The University of Oregon Index of Economic Indicators™ edged down 0.2 percent to 86.3 (1997=100).  Compared to six months ago, more than half the index components declined while the UO Index fell 5.9 percent (annualized).  In the past, declines of this magnitude signaled impending weakness in Oregon nonfarm payrolls.

Highlights of the report include:

•         Weak economic conditions continue to weigh on labor markets. Initial unemployment claims rose again, continuing the upward drift that began in April.  Employment services payrolls – largely temporary hiring – were essentially unchanged.  Both trends are disappointing and signal that despite being in a recovery phase, the pace of economic activity continues to fall short of that necessary to generate solid job growth.

•         Consumer confidence continued to decline.
Although household spending is growing, weak job growth tempers the pace of gains.

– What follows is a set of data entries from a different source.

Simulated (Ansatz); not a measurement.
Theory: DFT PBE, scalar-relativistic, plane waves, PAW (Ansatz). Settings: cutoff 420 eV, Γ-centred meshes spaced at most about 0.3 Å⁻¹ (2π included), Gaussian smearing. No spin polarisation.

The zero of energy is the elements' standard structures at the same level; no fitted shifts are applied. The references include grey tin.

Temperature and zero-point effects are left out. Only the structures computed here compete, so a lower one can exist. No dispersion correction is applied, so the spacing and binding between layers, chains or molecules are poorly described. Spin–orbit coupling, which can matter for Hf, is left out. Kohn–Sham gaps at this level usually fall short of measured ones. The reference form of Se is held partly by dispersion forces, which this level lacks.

•         New orders for nondefense nonaircraft capital goods rebounded
, largely offsetting a worrisome decline in July. This is a hopeful sign that the pace of manufacturing activity will not falter abruptly in the near future.

•         The interest rate spread between 10-year treasury bonds and the federal funds rate dropped for the fourth consecutive month as the deteriorating economic outlook prompted market participants to anticipate an expansion of monetary easing.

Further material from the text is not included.